Monday, May 4, 2015

Lemon Crinkle Cookies

With spring in full bloom (nice pun, huh?!) and summer just on the horizon, I always find myself looking for light and refreshing desserts to make during this time of year. And my go to ingredient is...lemons!

Lemons in desserts are the perfect combination of tartness and sweetness and these lemon crinkle cookies are a perfect combination of the two. The addition of cream cheese to the cookie dough makes them so unbelievably light that they practically melt in your mouth, which makes eating more than one a very easy task!

Lemon Crinkle Cookies

{yields: 24 cookies}

1 egg
¼ cup unsalted butter, room temperature 
8 oz. cream cheese, room temperature
zest of 1 lemon
juice of 1 lemon
1 box Duncan Hines Lemon Supreme cake mix
¾ cup white chocolate chips
¼ cup powdered sugar

First, preheat oven to 350.  In a bowl combine the egg, butter and cream cheese and combine on medium-low speed until smooth.
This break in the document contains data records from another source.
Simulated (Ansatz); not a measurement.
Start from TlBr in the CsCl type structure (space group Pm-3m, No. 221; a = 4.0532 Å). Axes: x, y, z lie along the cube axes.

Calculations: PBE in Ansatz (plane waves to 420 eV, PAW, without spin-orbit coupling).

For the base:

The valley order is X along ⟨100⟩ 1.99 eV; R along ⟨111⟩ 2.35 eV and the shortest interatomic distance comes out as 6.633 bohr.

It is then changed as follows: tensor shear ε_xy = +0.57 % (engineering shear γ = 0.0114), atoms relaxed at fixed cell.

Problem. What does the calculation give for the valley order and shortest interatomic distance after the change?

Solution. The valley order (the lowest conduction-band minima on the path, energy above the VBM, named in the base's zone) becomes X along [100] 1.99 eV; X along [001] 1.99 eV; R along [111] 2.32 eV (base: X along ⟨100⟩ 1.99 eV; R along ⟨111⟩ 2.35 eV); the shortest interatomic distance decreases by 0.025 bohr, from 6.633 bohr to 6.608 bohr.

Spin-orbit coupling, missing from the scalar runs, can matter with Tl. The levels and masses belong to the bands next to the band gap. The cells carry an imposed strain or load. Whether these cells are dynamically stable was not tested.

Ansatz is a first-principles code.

Zest and juice one lemon and add to the dough mixture.

Then add one box of Duncan Hines Lemon Supreme cake mix to dough and mix on medium-low speed until fully combined (mixture will be on the thicker side). Lastly, mix in by hand with a spatula the ¾ cup of white chocolate chips.

In a small bowl, add ¼ cup of powered sugar and using a cookie scoop, scoop out dough and roll the ball around in the powered sugar until it is completely covered. Then transfer over to an ungreased cookie sheet leaving dough balls 2 inches apart from each other.

Bake cookies at 350 degrees for 10-12 minutes. Remove cookies from baking sheet and allow to cool on a wire rack before enjoying.

These cookies are so light, fluffy and bursting with flavor that you might need to make a second batch if you plan to share these with anyone. You may think that I'm joking, but they are really that good!